Recently acquired a 4" Ruger GP-100 .357 (price too good to pass up). Primarily a .45 guy, so .357 is untrod ground for me. Thanks in no small part to the search function on these forums I’m fairly solid on ‘standard’ JHP ammunition choices. However I’m looking for input on the heavier rounds. Specifically hard-cast.
I’ve noted the 180gr WFNGC rates high marks. I’m curious about the general consensus on the 200gr offerings. As an example: DT states (YMMV) 1300fps on the 180 vs 1200fps on the 200. I tend to live by the bigger-is-better mantra, but figured I’d ask the question.
Is there a specific reason not to go with the 200gr WFNGC? Would either of these weights outperform more standard quality JHP offerings in a defensive role as opposed to strictly woods carry?
They’ll probably give you better penetration than a JHP.

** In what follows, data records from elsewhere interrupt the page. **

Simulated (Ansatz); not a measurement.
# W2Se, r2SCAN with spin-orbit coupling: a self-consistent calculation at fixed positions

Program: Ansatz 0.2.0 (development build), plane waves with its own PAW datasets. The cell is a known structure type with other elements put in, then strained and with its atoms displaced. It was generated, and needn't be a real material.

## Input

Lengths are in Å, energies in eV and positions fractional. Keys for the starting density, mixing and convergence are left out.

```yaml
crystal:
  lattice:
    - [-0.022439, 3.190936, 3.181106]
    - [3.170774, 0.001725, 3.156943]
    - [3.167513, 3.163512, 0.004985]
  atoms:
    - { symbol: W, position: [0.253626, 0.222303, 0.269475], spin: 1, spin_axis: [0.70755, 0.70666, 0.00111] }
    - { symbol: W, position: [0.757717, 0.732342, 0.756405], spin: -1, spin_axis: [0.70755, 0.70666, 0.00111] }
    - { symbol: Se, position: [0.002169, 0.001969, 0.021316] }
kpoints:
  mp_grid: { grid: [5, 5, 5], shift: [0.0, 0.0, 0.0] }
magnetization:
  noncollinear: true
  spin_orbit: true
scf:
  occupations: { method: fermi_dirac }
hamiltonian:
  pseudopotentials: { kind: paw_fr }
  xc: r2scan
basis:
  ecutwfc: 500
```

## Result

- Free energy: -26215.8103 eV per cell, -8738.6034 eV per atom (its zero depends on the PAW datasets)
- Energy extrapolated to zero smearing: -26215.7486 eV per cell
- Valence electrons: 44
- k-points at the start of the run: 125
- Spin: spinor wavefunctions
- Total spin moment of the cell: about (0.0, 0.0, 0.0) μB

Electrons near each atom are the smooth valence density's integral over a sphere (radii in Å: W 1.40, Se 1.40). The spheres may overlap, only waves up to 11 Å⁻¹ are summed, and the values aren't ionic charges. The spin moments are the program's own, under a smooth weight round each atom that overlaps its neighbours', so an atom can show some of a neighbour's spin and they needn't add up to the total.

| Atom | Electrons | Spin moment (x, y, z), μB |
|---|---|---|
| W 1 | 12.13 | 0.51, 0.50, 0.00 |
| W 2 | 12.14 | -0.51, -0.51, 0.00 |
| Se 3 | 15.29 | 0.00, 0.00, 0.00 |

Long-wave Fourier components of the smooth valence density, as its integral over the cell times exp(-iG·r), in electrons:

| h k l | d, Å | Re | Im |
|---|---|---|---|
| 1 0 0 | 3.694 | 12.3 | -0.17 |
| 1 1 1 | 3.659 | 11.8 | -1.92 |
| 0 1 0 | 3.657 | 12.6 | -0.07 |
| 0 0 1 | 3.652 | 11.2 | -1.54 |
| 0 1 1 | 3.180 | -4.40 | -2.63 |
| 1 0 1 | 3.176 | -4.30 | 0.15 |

Of the two choices you have described, the .357 200 gr. WFNGC @ 1200 fps will give you slightly better penetration (about 50" in soft tissue) than the 180 gr. WFNGC @ 1300 fps (about 47") assuming that neither round suffers significant deformation.
Since they are of identical configuration, both WFNGCs will crush the same amount of tissue over the same distance so I doubt that there is much to gained from the heavier load since a bullet that exits a body ceases to crush tissue at that point. The 200 gr. WFNGC might have an edge against heavy bone if that is a concern.
Might wanna check those DT velocities for yourself over a chronograph before taking DT’s word for it, too. That 4" tube may bleed off some of that steam.
Without knowing where you are and the critters that you are likely to encounter it’s hard to say what you ought to be using for “woods carry”, but I’d go with the heavier load as a general rule of thumb.
We cast and load a 185gr WFN-GC in the .357 Magnum. It’s a local favorite for deer and bear hunting. 1215fps from a 4 inch revolver and 1732fps from the Marlin 1894C lever. It’s rare that a hunter recovers a bullet on a deer, getting complete pass through. I doubt it would stay inside the body cavity of the average adult human.
The 200gr versions I’ve seen would have better sectional density and will theoretically penetrate deeper. Leaving published versus actual velocities alone, 20gr more at 100fps faster I don’t think is going to mean much difference to the animal or human. I have shot whitetail inside 50y with a bullet cast from the Lyman 358627 mould, which is a 215gr SWC-GC that weighs 230gr when cast from wheel weight alloy, sized, lubed, and gas check seated. Bang-flop both times.
Buy a box of each and use what shoots best from your gun.
My take-away thus far: the difference between 180-200gr hard-cast is the distance of the tree behind the target that soaks up the round. Non-deform is non-deform.
For the record, potential woodland adversaries: coyote, cougar, bear, and deer. Yes… deer as an adversary. A rutting buck ran across a busy four lane highway to target the driver’s door of my sedan (scared the bejesus out of my 16yr old son, who was driving). Crazy amount of damage to the car… the buck walked away. Laughing, I think.
They’re evil… don’t let anyone tell you any different.